YAKIMA, Wash. - Rosenda Strong was murdered over four years ago and her sister is still waiting on justice. Cissy Strong-Reyes spoke to the Yakima community at Yakima Valley College about the disappearance of her sister.
On September 30, 2018, Strong went missing. Cissy her sister said to the full conference room. Cissy remembers that night well. She said Rosenda came over and gave her a kiss on the forehead and said "I'll be back," this was the last time Cissy would see her sister alive.
Strong's body was discovered months later in a freezer by two homeless men.
Police say the death a young Yakama woman, whose body was found in late 2017 after she disappeared four days earlier, is being investigated as a homicide.

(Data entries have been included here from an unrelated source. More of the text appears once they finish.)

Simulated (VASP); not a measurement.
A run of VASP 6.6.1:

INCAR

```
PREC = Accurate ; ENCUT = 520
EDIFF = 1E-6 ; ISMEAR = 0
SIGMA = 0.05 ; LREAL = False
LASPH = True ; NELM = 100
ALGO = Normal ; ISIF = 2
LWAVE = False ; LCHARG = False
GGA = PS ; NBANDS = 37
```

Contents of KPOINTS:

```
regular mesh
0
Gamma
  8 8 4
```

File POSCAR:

Cissy said today is very heartfelt.
Cissy spoke to the community not only about her experiences but to be a voice for those who don't have one.
"Coming up on May 5 is the national awareness day of missing and murdered indigenous women and people (MMIWP)," said Cissy. "Today means this is the time to bring everything up, to have everyone listen and to be aware of what's going on in our communities."
Cissy told me she won't ever forget her sister. She wears a beaded necklace of her sister and also posts photos every Thursday for "Red Thursday" on her social media. She hasn't missed a post in four years.
Yakima County Superior Court Judge Sonia Rodriguez-True was on hand at the conference today. She told everyone in attendance she's never met Cissy before today. She has followed her on her social media.
"I first became aware of her and really began to admire her on Facebook," said Rodriguez-True. "It was extremely, I don't think the word inspirational does justice to the sort of leadership that Cissy has displayed and has brought to the MMIWP movement."
Cissy told me since her sister went missing, law enforcement only gave her an update once in four years.
She told me she's not asking for a lot for her and the families. She just wants law enforcement to be more transparent.
"Make sure that they put the families first or just let them know they haven't forgotten their loved ones, that they're investigating. I could just be that," said Cissy.
The FBI joined the tribal police's investigation. Four years later still nobody has been arrested.
Cissy said she can't say too much but that soon may be coming to an end.
This is a developing story and as soon as we know more, we'll be sure to update you.